In presidential elections, third parties spread themselves thin in order to conduct a national campaign. What if, instead, a third party focused as much as possible on one small state? What if the third party won that state?
In 2012, Green Party candidate Jill Stein spent a bit less than $1 million (numbers are from FEC data up to October 17th). Libertarian candidate Gary Johnson spent over $2M. The Constitution Party’s Virgil Goode spent close to $200K. By comparison the Romney campaign spent roughly $400M, and that doesn’t count Super PACs and party spending. We’ve seen estimates that the two major party campaigns spent close to $5 billion.
Spreading Johnson’s $2M or Stein’s $1M over 50 states means spending an average of $20-40,000 per state. Even without competition that’s not enough money to make a dent. In a sea of spending from the major parties it’s awfully hard to break through.
Now consider the One-State Strategy. The third party makes a decision early to focus on one small state. It focuses all of its money on that one state. Instead of spreading $1M over 50 states you spend $1M in just one state. Not only that, but the candidate is able to spend much more time in the one state, thus saving money on travel expenses. This idea works even better if the candidate is a resident of the chosen state.
Which state should a third party choose? For the Libertarian Party New Hampshire might be the natural choice. It is home to the Free State Project and has four electoral votes. The Greens could choose Rhode Island, also with four electoral votes.
In the 2012 presidential election, there were approximately 700,000 votes in New Hampshire, and 430,000 votes in Rhode Island. The LP could win NH with 250,000 votes. The Greens could win RI with less than 200,000.
There is a substantial difference between the two states. New Hampshire is a swing state, while Rhode Island is considered solidly in the Democratic column. It is not clear how this difference would impact the strategy.
On the one hand, it is harder for a third-party candidate to get their message heard in a swing state because of all the major party spending. It may also drive up the cost of advertising and reduce available ad inventory. On the other hand, most of the major party spending is focused on negative advertising, attacking each other. This leaves independent voters desperate for a clean choice. It can also be hoped that the Libertarian candidate would draw from both parties equally, as the LP message pulls from both parties depending on the issue. Thus, for New Hampshire, if the two major party candidates get about 230,000 votes each and the LP candidate gets 250,000, the LP would win NH.
Rhode Island present the other side of this for the Greens. It voted heavily for Obama in 2012. The major party candidates will spend little or nothing in a non-swing state. This reduces competition for ad inventory and hopefully reduces the price the Greens would have to pay for TV and radio spots. The Greens are more likely to draw their votes from the Democrat side, which lines up well with the goal of winning the state by pulling votes from the strongest competitor in that state.

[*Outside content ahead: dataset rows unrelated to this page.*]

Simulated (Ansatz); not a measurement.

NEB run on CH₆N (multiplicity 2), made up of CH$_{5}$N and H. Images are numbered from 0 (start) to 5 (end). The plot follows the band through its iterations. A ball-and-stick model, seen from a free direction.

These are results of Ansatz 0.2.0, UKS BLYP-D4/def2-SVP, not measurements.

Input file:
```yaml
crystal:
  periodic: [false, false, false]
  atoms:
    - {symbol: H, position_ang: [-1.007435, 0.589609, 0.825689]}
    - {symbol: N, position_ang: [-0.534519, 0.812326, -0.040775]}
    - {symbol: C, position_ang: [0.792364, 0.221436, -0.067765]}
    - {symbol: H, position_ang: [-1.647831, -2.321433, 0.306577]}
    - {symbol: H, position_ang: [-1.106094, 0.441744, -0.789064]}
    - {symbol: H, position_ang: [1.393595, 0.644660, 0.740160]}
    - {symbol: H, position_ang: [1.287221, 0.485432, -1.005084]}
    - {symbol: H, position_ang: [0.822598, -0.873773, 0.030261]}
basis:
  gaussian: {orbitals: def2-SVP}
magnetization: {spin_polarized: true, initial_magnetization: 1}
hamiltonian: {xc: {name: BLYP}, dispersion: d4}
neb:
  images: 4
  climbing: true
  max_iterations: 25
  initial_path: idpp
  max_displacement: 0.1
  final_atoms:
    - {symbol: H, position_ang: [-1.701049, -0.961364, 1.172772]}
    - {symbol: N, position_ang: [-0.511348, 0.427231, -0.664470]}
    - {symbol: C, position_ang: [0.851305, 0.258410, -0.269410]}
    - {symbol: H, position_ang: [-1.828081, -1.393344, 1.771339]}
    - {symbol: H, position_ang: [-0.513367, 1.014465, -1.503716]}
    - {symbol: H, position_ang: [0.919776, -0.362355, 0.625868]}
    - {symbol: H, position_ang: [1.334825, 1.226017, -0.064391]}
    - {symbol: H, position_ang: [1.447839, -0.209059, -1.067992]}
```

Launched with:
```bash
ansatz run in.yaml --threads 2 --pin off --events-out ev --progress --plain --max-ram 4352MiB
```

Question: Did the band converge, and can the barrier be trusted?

Of course it’s not so simple as to say: “Poof, we’re doing a one-state strategy this time.” Despite their small size, the third parties have their own establishments and parochialism to deal with. Party leadership in states other than the chosen one may resent the focus on that state and the lack of attention to their own state. One would hope that these leaders could see the value in the strategy and “take one for the team.” But that may be an optimistic view of state and local third party leadership.
Why the one-state strategy? First, concentrating resources and effort in a smaller area does work. In 2010 I was the Libertarian candidate for Governor of New York. We spent about $10,000 on a relatively small burst of TV and radio advertising in the Albany area. Statewide we got 1% of the vote. We got our best results where we advertised, with over 3% of the vote in the four largest and most central counties there: Albany, Rensselaer, Saratoga and Schenectady. We had more votes on our line in all four than Andrew Cuomo got on the Democrat-controlled Working Families line. In Bronx County, our worst, we had about 0.2% of the vote. So we did 15 times better in our strongest county than our weakest, and triple our statewide average.
By comparison, Jimmy McMillan of the Rent is Too Damn High party fell just short of our total statewide with 0.9% of the vote. He got votes due to the celebrity he attained from our one statewide debate which vaulted him to a brief moment of fame.
He was even mocked on Saturday Night Live.
While third parties seem to think celebrity candidates are the answer to getting votes, we did get more votes than McMillan. But the results show that the celebrity vote spreads more evenly than targeted advertising.
In his strongest county, New York (Manhattan), he had 1.1%, and in his weakest (Yates) he had 0.5%. This is in stark contrast to our results. His strongest was only double his weakest where our strongest-weakest ratio was 15-1. And his strongest county to statewide average ratio was 1.2-1 where ours was 3-1.
We spent less than $10K on advertising to get 3% of the vote for a third party in an area with a population slightly smaller than Rhode Island and half the size of New Hampshire. Now imagine what a third-party candidate could do by spending $1 million in advertising in one of those states.